At the National Gallery, a Pig-Out on Impressionism
B"uhrle collection records artists' turning points
WASHINGTON
LIKE some black-robed judge of beauty, the great Swiss collector Emil B"uhrle (1890-1956) had a place in his home where he ruled on whether a painting would be admitted to his collection. It was a broad shelf in his library known as ``the bench of the accused,'' and some works which he initially disliked or was unsure of received intense scrutiny there before he decided to buy. There is no way to tell when visiting ``The Passionate Eye: Impressionist and Other Master Paintings from the E.G. B"uhrle Collection,'' at the National Gallery, which were the ``accused'' paintings. But each viewer might have his own ``bench of the accused.'' For there is tough eye behind this formidable and stunning grouping of 85 paintings from one of the legendary private collections of the 20th century. The exhibition will be on view at the gallery, its only United States stop, until July 15; then it travels to Canada, Japan, and England.
``E.G. B"uhrle is someone whose eye was so sensitive, so extraordinarily tuned!'' says National Gallery Director J. Carter Brown. He was ``willing to take risks and buy tough, challenging pictures.'' Mr. Carter Brown points out that B"uhrle began collecting back in the 1920s and '30s, ``before so many of these artists became canonized.''
In an accompanying catalog, B"uhrle expert Margrit Hahnloser-Ingold notes that the German-born B"uhrle was a student of art history turned industrialist and art collector. This show is a centennial tribute to B"uhrle, who acquired the majority of his works in just 20 years, between 1936 and '56. Almost a compulsive collector, he sometimes bought paintings by the dozen, like rolls.

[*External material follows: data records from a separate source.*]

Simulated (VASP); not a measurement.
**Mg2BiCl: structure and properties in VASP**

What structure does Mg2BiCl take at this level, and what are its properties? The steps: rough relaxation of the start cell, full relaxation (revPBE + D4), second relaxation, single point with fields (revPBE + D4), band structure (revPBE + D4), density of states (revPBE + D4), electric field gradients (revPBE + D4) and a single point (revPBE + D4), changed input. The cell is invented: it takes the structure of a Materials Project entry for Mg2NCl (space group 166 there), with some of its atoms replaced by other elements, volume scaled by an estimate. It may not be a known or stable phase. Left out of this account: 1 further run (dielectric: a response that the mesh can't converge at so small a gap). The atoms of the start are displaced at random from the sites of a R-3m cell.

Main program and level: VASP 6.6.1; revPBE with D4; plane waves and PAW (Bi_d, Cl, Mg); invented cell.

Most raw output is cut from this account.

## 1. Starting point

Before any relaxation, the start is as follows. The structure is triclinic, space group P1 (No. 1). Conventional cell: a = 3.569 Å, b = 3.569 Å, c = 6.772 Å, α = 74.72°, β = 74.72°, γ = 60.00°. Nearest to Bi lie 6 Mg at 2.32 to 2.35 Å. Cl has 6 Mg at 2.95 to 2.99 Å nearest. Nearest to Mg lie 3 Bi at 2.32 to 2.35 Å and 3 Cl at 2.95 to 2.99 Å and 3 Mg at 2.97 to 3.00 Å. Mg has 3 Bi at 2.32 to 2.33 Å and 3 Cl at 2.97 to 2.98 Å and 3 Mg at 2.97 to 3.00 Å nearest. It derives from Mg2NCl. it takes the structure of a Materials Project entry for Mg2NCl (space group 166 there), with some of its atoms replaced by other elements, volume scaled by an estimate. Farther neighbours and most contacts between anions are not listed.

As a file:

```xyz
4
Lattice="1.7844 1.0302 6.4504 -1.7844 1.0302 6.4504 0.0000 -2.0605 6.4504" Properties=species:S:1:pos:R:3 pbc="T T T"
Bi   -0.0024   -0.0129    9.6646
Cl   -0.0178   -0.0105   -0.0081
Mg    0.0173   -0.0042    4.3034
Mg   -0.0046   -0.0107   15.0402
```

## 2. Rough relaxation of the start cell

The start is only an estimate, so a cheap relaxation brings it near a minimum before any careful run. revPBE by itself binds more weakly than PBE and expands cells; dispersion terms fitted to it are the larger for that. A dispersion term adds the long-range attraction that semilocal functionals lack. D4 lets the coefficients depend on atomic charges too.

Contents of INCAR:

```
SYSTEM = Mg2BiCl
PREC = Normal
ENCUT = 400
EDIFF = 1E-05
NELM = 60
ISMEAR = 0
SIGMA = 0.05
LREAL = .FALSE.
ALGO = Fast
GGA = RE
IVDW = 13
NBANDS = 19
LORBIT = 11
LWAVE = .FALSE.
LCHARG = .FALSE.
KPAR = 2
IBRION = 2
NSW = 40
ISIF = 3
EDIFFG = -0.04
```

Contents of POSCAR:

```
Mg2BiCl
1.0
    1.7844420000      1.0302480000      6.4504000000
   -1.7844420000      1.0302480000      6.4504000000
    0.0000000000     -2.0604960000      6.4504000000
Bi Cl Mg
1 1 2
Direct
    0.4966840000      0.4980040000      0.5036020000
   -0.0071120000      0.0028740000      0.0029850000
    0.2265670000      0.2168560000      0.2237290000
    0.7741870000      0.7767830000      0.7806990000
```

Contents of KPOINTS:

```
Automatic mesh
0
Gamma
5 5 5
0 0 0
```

Charles Moffett, the gallery's senior curator of paintings, says, ``These pictures were chosen with extraordinary intellectual rigor. ... They are often pictures on which the artist's oeuvre or work turned. They are extraordinary moments in each artist's career.''
Singling out some of the paintings, Moffett speaks of ``a group of absolutely astonishing C'ezannes'': ``Mont St. Victoire, 1904-1906,'' ``The Boy in the Red Vest,'' ``Wheat Field with Cypresses,'' and ``Self-Portrait with Palette.'' He also points out the ``divine high-Impressionist pictures - mainly Renoirs, Monets, Sisleys, Pissarros....'' And he notes that Van Gogh's ``The Sower,'' is one of that painter's most ``extraordinary images,'' one that draws people ``like a magnet.''
``The Sower'' is a compulsively beautiful picture, in which the purple silhouette of the sower is topped by a gold disc of sun floating near the horizon, the land violet, brown and green furrows, the sky an acrid lemon-lime, with an auburn tree leaning diagonally.
The rigor of B"uhrle's judgment as a collector can also be seen in some of the less lovable paintings he chose, often atypical of the artist: like Edouard Manet's bloody ``The Suicide,'' seen dead on a bed with pistol in hand, and Eugene Delacroix's self-explanatory ``A Turkish Officer Killed in the Mountains,'' and his ``The Death of Hassan.''
This exhibition, whittled down from the more than 300 works B"uhrle collected during his lifetime, also includes such masterpieces as Francisco Goya's ``Procession in Valencia,'' Canaletto's ``The Grand Canal,'' and Franz Hals's ``Portrait of a Man.''
Mrs. Hortense Anda-B"uhrle, the collector's daughter and president of the Foundation Emil G. B"uhrle Collection, noted at the opening that, after this world tour, the collection will be retired from international lending and shown only at the foundation's home in Zurich.
``The Passionate Eye: Impressionist and Other Master Paintings from the E.G. B"uhrle Collection'' will travel to the Montreal Museum of Fine Arts Aug. 3-Oct. 14; the Yokohama Museum of Art in Japan, Nov. 2-Jan. 13, 1991; and the Royal Academy of Arts in London, Feb. 1-April 14, 1991.